Listening to the West Point and Copenhagen speeches, many conservatives have been pleased or surprised, to varying degrees, by what they hope is a turn by the president away from a leftist, academic bent in foreign policy and toward a more muscular and mature assertion of American power. His decision to deploy 30,000 troops was enthusiastically received. As one conservative on Capitol Hill described his Nobel Peace Prize speech, “Grading on a curve, it was his best yet.” Others were even more enthusiastic.

But there is now, I would suggest, a problem of credibility and coherence that Obama must overcome. On the credibility front, the non-deadline deadline of his West Point speech raised questions about whether the president signaled a less than fulsome commitment to the difficult counterinsurgency. Will this war of necessity gain his full attention and elicit from him the robust leadership that is essential to maintaining public support and convincing friends and foes that we mean to stick it out even when casualties increase and antiwar voices scream for retreat? Obama will need to make it explicit that the transition out of Afghanistan, as his secretary of defense put it, “will be the same kind of gradual conditions-based transition, province by province, district by district, that we saw in Iraq … [and] will be made by our commanders on the ground, not here in Washington.”

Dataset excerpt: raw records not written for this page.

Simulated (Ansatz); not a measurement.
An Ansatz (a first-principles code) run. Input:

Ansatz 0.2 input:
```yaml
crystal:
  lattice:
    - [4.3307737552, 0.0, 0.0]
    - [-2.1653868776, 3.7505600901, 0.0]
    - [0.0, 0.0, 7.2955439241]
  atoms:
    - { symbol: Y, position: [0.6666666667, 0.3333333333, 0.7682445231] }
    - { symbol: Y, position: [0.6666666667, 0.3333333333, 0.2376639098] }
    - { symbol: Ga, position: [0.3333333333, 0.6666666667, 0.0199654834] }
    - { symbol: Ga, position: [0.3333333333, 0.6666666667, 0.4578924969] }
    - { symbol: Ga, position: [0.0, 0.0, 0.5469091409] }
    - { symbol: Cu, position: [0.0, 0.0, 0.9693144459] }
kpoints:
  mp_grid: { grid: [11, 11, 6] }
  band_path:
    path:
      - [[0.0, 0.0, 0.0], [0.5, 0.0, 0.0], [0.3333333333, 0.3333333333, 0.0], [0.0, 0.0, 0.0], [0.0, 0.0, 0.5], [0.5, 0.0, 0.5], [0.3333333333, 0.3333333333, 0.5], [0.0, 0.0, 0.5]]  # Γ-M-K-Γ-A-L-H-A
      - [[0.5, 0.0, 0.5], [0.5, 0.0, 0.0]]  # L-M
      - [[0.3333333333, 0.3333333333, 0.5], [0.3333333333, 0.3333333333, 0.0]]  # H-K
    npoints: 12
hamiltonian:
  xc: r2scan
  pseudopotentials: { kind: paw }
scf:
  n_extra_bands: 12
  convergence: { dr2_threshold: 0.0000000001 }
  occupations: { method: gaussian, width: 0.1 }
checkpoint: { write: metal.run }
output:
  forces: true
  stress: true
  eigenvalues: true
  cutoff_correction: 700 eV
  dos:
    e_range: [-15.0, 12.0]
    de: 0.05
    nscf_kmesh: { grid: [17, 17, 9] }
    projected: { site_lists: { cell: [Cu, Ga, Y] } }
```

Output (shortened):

There is also a problem of coherence. In his two major speeches, Obama has talked about human rights. However, his record in this regard has been appalling. Obama, as Jackson Diehl noted, couldn’t bring himself to mention Neda Agha-Soltan at Oslo, a fact which Jackson believes reflects “a continuing failure of nerve or judgment.” So will the president now come out forcefully for the funding of Iranian advocates of democracy? And will he rethink his engagement of Burma and Sudan, as well as his reticence regarding human rights in China?

Likewise, Obama’s moral preening on the war on terror — no enhanced interrogations, shuttling detainees off to terrorist laboratories like Yemen, a public trial for KSM, a war against the CIA — is badly out of sync with the nature of the enemy we face. Obama has conceded that we’re dealing with evil. Do we give an evil man free cable-news time in the “trial of the century,” as the president described in Oslo, “to justify the murder of innocents”? Can we not even slap evil men’s faces to save innocents?

And then there are the rogue states bent on acquiring nuclear weapons. At Oslo, Obama declared that “it is also incumbent upon all of us to insist that nations like Iran and North Korea do not game the system. Those who claim to respect international law cannot avert their eyes when those laws are flouted. Those who care for their own security cannot ignore the danger of an arms race in the Middle East or East Asia. Those who seek peace cannot stand idly by as nations arm themselves for nuclear war.” But we’ve been doing a lot of standing by idly and, by keeping mum about the secret Qom site and refusing to hear “no” for an answer in Geneva, we have assisted Iran in gaming the system. We did nothing to enforce international agreements that the mullahs violated with the construction of the Qom plant. As for North Korea, we’re engaging them once again, giving them the prestige and refuge from sanctions that go with endless talks. (Even the New York Times concedes that “American and South Korean officials remain unconvinced that the North would give up its nuclear weapons, fearing that it wants to use a new round of talks to escape sanctions and obtain aid.”) With regard to Obama’s Oslo rhetoric, we’re left wondering: what is he talking about?

So the rhetoric, to the delight of many conservatives, has improved. Yet it’s also wildly at odds with the administration’s conduct. Cynics will call it hypocrisy. Optimists will call it a leading indicator of a shift in policy. We simply don’t know at this stage. What we do know is that the Left’s favored approach — incessant apologizing, bullying and betraying of friends, and vision of American un-exceptionalism — has proved to be a colossal failure. Observers as diverse as Leslie Gelb and Dick Cheney agree that we have nothing to show for all the bowing and scraping. So it may be that the Obami are preparing to pivot and leave their hippy-dippy, we-are-the-worldism behind. We’ll know when Obama’s actions better match his more mature rhetoric. And not before.